Real Flight Booking Site vs Fake Travel Agency
How to tell a genuine airline or authorised travel agent from a fraudulent booking site that takes payment for tickets that do not exist.
Last reviewed: 1 June 2026
Fake travel agencies and booking sites accept payment for flights, holidays, and accommodation, then issue invalid confirmation codes or simply disappear. Victims often discover the fraud only at the airport when the airline has no record of their booking.
Side-by-side comparison
| Genuine booking site / travel agent | Fake travel agency | |
|---|---|---|
| IATA or regulator accreditation | Accredited by IATA (look for the IATA agent number) or licensed by a national travel authority (e.g., ATOL in the UK, ASTA in the US) | No IATA number; no national licence; may display fake trust logos |
| Price | Prices are competitive but comparable to the airline's own website and other major OTAs | Prices dramatically below the airline's own fare — sometimes half price or lower for popular routes |
| Booking confirmation | Provides a genuine airline booking reference that resolves on the airline's own website | Provides a confirmation number that does not resolve on the airline's site or returns 'not found' |
| Payment security | Uses secure, recognisable payment processors; accepts credit card (with chargeback rights) | Requests bank transfer, cryptocurrency, or asks you to buy gift cards for 'payment processing' |
| Contact details | Published phone number, email, and office address; answerable before and after booking | Contact details absent or unresponsive after payment; customer service inbox is a dead end |
| Website longevity | Domain registered for years; consistently reviewed on independent travel forums | Domain registered recently; reviews are sparse or suspiciously uniformly positive |
Common red flags
- Prices for flights or packages significantly below the airline's own website
- Booking confirmation number does not resolve on the airline's website
- Payment requested by bank transfer, cryptocurrency, or gift card
- No IATA accreditation or national travel-agent licence number
- Website domain was registered recently and has no independent review history
Verification steps
- After booking anywhere other than an airline's direct site, verify the booking reference on the airline's own website before travelling
- Check the agency's IATA number or national licence on the relevant authority's public directory
- Pay by credit card where possible to preserve chargeback rights if the booking proves fraudulent
What not to do
- Do not pay for flights or holidays by bank transfer, cryptocurrency, or gift card
- Do not assume a low price is legitimate without verifying the agent's accreditation
- Do not wait until the airport to check whether your booking reference is valid
A safe response
If your booking reference is invalid, contact the agency immediately and, if no response, contact your card provider to initiate a chargeback. Book replacement travel directly through the airline. Report the fraudulent site to your national consumer protection authority.

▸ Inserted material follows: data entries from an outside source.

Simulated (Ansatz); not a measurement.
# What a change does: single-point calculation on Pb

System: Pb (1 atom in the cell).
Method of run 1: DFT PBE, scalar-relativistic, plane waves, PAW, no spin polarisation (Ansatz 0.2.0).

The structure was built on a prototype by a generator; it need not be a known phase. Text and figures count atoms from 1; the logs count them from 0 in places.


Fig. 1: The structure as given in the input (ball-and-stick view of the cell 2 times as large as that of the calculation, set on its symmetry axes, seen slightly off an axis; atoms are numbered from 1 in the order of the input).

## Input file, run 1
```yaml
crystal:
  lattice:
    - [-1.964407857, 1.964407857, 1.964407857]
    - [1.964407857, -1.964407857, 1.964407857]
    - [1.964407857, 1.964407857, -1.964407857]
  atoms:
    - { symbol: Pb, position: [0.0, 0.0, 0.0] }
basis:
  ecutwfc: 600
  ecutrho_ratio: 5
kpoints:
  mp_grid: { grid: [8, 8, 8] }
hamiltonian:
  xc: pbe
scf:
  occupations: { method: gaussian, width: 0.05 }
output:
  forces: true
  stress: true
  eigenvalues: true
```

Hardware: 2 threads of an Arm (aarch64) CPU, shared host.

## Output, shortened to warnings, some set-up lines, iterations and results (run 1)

Frequently asked questions
Is it safe to book flights through third-party comparison sites?
Most established comparison and booking sites (Skyscanner, Google Flights, Kayak, Expedia) are legitimate and accredited. The risk comes from obscure sites found via social media ads or search ads that undercut all other prices significantly.
What does ATOL protection mean for UK travellers?
ATOL (Air Travel Organiser's Licence) protects UK consumers who book package holidays including flights. If the operator goes out of business, ATOL provides a refund or repatriation. Verify an agent's ATOL number on the CAA website at caa.co.uk.